I had always considered external CSS files a best practice in web development. It does, however, seem fairly counter-intuitive. Why would we fetch the HTML for a page, then wait around for another round trip to fetch the styles, deal with all the handshakes and latency involved in the process, and then eventually render a page. Latency is always a constraint, but it is especially brutal under inconsistent network conditions. Immediacy is the killer feature of the Internet and the World Wide Web, and by imposing a few constraints on our process, we can make it happen way more often.
Performance advocates like Ilya Grigorik, an engineer at Google, have given a lot of talks advocating alternate practices like inlining critical CSS in order to drastically speed up rendering time. A lot of organizations that make good use of these ideas, but it seems to me that many individual developers have not paid much attention to these ideas. It can also be paralyzing to think that new specs like HTTP/2 will upend some of our current optimization efforts. I think, however, that new specs will be easier to adopt by focusing in now on the general notion that render-blocking latency is an inhibiting factor that can be avoided. HTTP/2 features like server push will be an option you may want to consider working towards right now, but browser and server support may put you uncomfortably on the bleeding edge and I think big gains can be made without committing to this process.
We use external CSS files in order to let browsers cache our assets and to simplifying our workflow. I think there are a lot of cases where caching the stylesheets is beneficial, but these benefits are lost on the user in many legitimate cases. Users will need to pay a big upfront cost when they first visit your page and any time you change your CSS files. These are in no way edge cases. If you want to ensure a great user experience every time, you should attempt to make each page render feel immediate.
Addressing the workflow issue: I take the approach of writing all the CSS to external files, then programmatically include critical CSS in a
<style> tag in the head. This will be done different ways depending on your server-side environment, but ensures I do not repeat myself and take on a programming flow that can be more easily explained when it comes to collaborating. Non-critical CSS (perhaps thought of as, "below the fold" content) should be “asynchronized” so that they do not block the page rendering.

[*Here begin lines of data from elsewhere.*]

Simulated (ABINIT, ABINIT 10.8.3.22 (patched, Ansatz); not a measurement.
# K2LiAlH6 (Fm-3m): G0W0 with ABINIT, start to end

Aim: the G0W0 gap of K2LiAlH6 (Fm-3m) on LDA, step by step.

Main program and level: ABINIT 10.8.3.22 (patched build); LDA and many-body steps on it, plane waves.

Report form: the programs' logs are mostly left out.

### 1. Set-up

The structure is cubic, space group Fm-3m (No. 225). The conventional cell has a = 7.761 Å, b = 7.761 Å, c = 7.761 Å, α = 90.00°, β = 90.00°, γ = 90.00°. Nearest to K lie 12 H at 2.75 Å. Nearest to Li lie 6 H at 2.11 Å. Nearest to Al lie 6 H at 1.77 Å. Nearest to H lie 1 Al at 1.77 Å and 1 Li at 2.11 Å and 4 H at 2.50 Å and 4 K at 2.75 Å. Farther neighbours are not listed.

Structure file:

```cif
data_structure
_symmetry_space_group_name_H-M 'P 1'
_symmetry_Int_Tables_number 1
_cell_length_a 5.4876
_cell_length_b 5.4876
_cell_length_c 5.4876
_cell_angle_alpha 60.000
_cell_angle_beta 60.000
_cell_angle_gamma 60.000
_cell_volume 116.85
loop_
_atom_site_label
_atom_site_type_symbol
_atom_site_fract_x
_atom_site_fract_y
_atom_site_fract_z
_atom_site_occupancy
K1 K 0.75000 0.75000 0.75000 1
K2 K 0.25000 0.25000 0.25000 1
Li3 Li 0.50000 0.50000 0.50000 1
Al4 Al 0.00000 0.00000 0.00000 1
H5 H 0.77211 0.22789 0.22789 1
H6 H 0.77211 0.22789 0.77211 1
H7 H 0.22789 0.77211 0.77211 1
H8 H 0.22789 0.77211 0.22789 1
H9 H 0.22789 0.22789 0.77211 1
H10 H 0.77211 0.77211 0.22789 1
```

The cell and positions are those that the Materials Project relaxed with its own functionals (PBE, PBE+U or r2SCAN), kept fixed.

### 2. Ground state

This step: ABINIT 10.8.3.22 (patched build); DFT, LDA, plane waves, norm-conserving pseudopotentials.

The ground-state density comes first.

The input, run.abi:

This asynchronization of CSS is such an “anti-pattern” that you cannot even achieve it without a blatant hack. But it is a hack that does not add substantial complexity or debt, so it is worthwhile. There are a few alternate ways to achieve the asynchronization, but my approach is to add a bogus media attribute to the stylesheet link to any random string, such as “butthead”. You can use any string other than the functional keywords such as "all", "print", "screen", etc.
<link rel="stylesheet" media="bogus" href="styles.css" onload="if(media!='all')media='all'" />
For any page where time to render will have a critical impact on user experience, we should eliminate the latency tax as much as we can. There are various projects and specifications working to address some of these concerns. Google’s Accelerated Mobile Pages project enforces the constraint of inline CSS explicitly and it will be interesting to see what influences it will have in the future of the web. HTTP/2, and all future specs will continue to change a lot of “best practices” as well. There are also advances is "offline-first" approaches that are worth looking into. All of this can be taken advantage of when it is appropriate to do so, but don't feel like you need to learn all of this in order to make performance a priority, especially if it will complicate things. The best optimizations add little complex overhead. Focusing on a few basic common-sense principles around latency will help you achieve a lot of gains now and put you in the mindset to make the right decisions going forward.
Eliminating asset round-trips can be a gateway drug for thinking about performance in general. If you find this stuff interesting, there is a lot you can learn. The rabbit hole goes deep, though, and we do not want to “over-optimize” or “optimize prematurely” and introduce the kind of overhead that makes communication with other developers difficult. By adopting a few high level constraints into your projects, these optimizations will become an empowering part of your workflow and not a complication.
The application landscape is fracturing and the native vs web vs bots vs whatever debate will rage on. This might make you less concerned with specific web optimization strategies, but I see it as an opportunity to focus the "web" on the web's purpose, which is, as I mentioned before, immediacy. We have expectations of immediacy on the web. Most developers will build a website or two along the way no matter what their specialization, and learning to deliver on the platform's primary ambition is a fulfilling exercise for any developer.